Nancy McGruder

Nancy McGruderNo one really knows when Nancy Mcgruder was born but according to James Dinsmore’s documents, it must have been about 1810.  She was bought as a slave by John Minor from a Kentucky slave trader.  A few years before Minor and Dinsmore purchased a plantation in Louisiana in 1828, James bought Nancy and several other slaves from Minor, later moving her to his Bayou Black plantation.  Although Nancy mostly worked in the house, James also hired her out to neighbors.  In family documents, Nancy was included in a household with an enslaved man, Vincent, who was owned by someone other than Dinsmore.

When James sold his plantation in 1842, he proposed leaving Nancy and hiring her out to the new owner.  He was told that the new family already had enough slaves to work in their home and would send Nancy out to the fields to work if she were left with them.  Nancy indicated to James that she would rather go to Kentucky with the Dinsmore’s than stay in Louisiana and work in the fields, so she accompanied the family north.  This indicates that, though her husband was going to be left behind in Louisiana, she may have expected to find some family or at least better living conditions in Kentucky.

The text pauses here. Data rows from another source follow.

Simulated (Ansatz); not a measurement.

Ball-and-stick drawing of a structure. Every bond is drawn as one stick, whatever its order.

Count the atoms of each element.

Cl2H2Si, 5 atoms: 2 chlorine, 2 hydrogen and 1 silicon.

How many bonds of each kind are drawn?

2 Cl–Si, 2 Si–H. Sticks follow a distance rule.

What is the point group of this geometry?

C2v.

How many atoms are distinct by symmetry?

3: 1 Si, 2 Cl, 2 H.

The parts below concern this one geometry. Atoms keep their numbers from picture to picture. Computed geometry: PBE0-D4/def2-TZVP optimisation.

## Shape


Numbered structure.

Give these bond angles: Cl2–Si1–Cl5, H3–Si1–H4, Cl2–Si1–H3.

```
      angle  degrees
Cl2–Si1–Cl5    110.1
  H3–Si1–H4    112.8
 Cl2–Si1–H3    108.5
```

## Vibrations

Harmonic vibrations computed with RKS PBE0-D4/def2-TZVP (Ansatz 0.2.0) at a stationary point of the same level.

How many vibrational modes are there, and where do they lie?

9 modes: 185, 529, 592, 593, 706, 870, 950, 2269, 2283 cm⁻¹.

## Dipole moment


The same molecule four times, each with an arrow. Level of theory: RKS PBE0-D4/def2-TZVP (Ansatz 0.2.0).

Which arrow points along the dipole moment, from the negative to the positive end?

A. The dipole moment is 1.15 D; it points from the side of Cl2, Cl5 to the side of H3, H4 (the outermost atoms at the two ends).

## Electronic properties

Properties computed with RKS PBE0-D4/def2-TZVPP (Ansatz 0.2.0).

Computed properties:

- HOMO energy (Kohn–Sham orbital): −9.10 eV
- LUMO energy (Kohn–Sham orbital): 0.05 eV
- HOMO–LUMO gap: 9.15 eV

Once in Kentucky, Nancy Mcgruder joined the local Baptist church on Middle Creek.  Although James built two slave cabins on his farm, these would have likely been filled by the ten other enslaved African Americans on the property.  Nancy may have lived in the back part of the kitchen cabin; this would have allowed her to always be close to the kitchen fire and serve as cook.  She also may have lived in her own cabin near the present-day Roseberry house.

Nancy was the only slave on the property that is known to have run away.  She left the Dinsmore family in September of 1865 – after most slaves in the United States had been freed but before those in Kentucky were.  She was “excluded” from her church for leaving the state “in a disorderly manner.” By 1870, Nancy was living with and employed by a white family in Oxford, Ohio.  After James’ death, Julia Dinsmore noted in her journal that Nancy visited her occasionally and letters from Nancy indicate that she still relied on the Dinsmore family for money when she was in need.

As she aged, Nancy had trouble finding work and in the early 1880s, she eventually returned to the farm in Boone County for good.  She lived for twenty more years, moving into the family home in the early 1900s when she could no longer get around.  Her death and funeral in 1906 were recorded in detail by Julia Dinsmore, as was her burial in the family graveyard.  To remember the woman who had been a large part of her childhood and adult life, Julia saved Nancy’s tobacco pipe and eyeshade, and the 1901 watercolor painting of Nancy that was painted by Isabella Selmes was placed on the dining room mantle where it remains today.